Something about a conversation with God

Something about a conversation with God


A few days went by, then a couple of weeks, where I just didn’t connect with God.

I’d flick off my lamp, feeling cosy, satisfied and perfectly comfortable to shut my eyes and have a good sleep.

Nighttime was when I usually mulled over the day and would connect with God the best. I’d process and read, pray and think, and be recharged to tackle the following day through time spent with Him. Mornings were more of a snooze, haze and scramble.

Thoughts of God grew few and far between in those weeks, and I did little to place myself in the space of communing with Him. Listening, praying, conversing and reading to keep the relationship moving along felt like hard work. At times, it started to feel just a bit too invasive and confronting. Life was cruising, and I was satisfied.

It was two weeks deep into my cosy sleeping routine, the growing disconnect from Him hit me front on. It was a chasm. Any comfort I’d experienced in those preceding weeks quickly placed me on its edge. My lamp got turned back on.

I lay in bed, my attitude jaded by the sudden disruption to my new routine, unable to sleep comfortable and satisfied as I recently had. It was too late for digging deep to get to the bottom of what was going on. But the disconnect was unbearable.

I asked Him what was going on.

Immediately I was delivered a vivid picture.

It felt relaxed, simple and warm. It was unambiguous and filled my mind, peacefully.

The picture saw Jesus facing me at a table, his arms outstretched. He was pleased, kind and trustworthy. I sat opposite him, nearby, but my back twisted away. I was preoccupied with something. My gaze was fixed, and amusement consumed my face.

As I awoke the next morning, the picture returned.

‘What was it that was so fascinating?’, I asked, feeling full as I digested the picture.

The image zoomed in; away from Him and onto the object on which my gaze fixed. A small grey dust-collecting, mantelpiece-type object sat in my lap. Fascinated, I looked at it from different angles. The ornament was an idol.

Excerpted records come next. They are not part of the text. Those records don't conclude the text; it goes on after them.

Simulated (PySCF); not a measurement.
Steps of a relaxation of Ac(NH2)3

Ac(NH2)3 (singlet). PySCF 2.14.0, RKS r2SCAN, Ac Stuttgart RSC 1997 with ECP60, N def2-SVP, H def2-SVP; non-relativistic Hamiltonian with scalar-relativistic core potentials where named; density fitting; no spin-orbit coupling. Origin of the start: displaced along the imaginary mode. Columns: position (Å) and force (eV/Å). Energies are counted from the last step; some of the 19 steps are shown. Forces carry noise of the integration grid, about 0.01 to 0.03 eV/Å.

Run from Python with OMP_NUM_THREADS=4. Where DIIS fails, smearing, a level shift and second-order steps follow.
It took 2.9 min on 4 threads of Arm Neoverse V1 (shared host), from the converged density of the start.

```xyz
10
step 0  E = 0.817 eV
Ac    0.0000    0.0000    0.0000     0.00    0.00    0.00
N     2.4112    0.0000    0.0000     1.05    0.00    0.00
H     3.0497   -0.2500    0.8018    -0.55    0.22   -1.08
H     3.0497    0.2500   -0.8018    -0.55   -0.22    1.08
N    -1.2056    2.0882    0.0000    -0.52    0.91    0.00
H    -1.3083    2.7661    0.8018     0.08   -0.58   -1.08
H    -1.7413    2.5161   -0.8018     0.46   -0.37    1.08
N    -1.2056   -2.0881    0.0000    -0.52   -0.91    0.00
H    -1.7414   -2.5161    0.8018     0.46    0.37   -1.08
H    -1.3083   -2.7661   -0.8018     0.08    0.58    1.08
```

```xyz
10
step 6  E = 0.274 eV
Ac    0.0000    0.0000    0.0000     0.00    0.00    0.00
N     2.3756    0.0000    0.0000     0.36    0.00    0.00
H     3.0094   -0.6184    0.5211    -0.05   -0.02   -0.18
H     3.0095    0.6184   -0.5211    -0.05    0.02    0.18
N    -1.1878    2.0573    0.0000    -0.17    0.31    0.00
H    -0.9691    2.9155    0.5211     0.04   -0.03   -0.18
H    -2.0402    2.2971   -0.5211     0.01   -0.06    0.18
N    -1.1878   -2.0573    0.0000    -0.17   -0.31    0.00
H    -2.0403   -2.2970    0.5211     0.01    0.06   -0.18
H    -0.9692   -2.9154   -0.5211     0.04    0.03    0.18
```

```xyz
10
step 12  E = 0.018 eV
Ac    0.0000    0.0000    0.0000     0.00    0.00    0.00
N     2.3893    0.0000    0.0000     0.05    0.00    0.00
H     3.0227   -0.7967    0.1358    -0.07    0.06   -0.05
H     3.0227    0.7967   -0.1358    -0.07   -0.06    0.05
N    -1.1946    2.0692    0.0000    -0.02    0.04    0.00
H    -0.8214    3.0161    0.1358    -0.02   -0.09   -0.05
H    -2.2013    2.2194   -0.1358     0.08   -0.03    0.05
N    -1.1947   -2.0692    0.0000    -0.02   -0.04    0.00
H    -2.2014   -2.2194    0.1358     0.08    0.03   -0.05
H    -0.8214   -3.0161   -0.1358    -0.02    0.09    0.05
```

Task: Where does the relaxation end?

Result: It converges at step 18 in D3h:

Driving to work, I’d held off asking my next question. I was a little too certain I’d get another piece of the puzzle quickly and wasn’t sure I was ready for a hefty revelation ten minutes before I started a bunch of colonoscopies. But it felt safe to ask. The disconnect was grating. So I ventured further.

‘God, what’s that idol looking thing?’

‘That relationship’.

He answered at the same time I asked. And I knew.

‘Remember your first love’, His warm and kind face front of me. Memories of the personal knowledge of His hope, His provision, His sacrifice, His grounding and His forgiveness surrounded me. I knew of a jealous passion.

“It is for freedom that Christ has set us free. Stand firm, then, and do not let yourselves be burdened again by a yoke of slavery.”

Galatians 5:1

With six minutes to spare, I recognised what He’d already accomplished on the cross: complete and constant union with Himself. The relationship I’d crowned capable of bringing satisfaction needed to be put back on the mantelpiece, its function a gift to complement and be enjoyed. Nothing could compete with Jesus; nothing could wholly satisfy. The chasm was closed.

What replaced the chasm was a peaceful freedom to chose Jesus. It engulfed me. I felt free to read a favourite devotion, free to not; free to pray, free to not; free reflect and listen, free to not. Free from regime or quotas. But free to enjoy the abundant and unhindered connection with a God that gave it all, so that communing with Him led to the only true satisfaction around.

When I turned to look at His face, the choice was easy.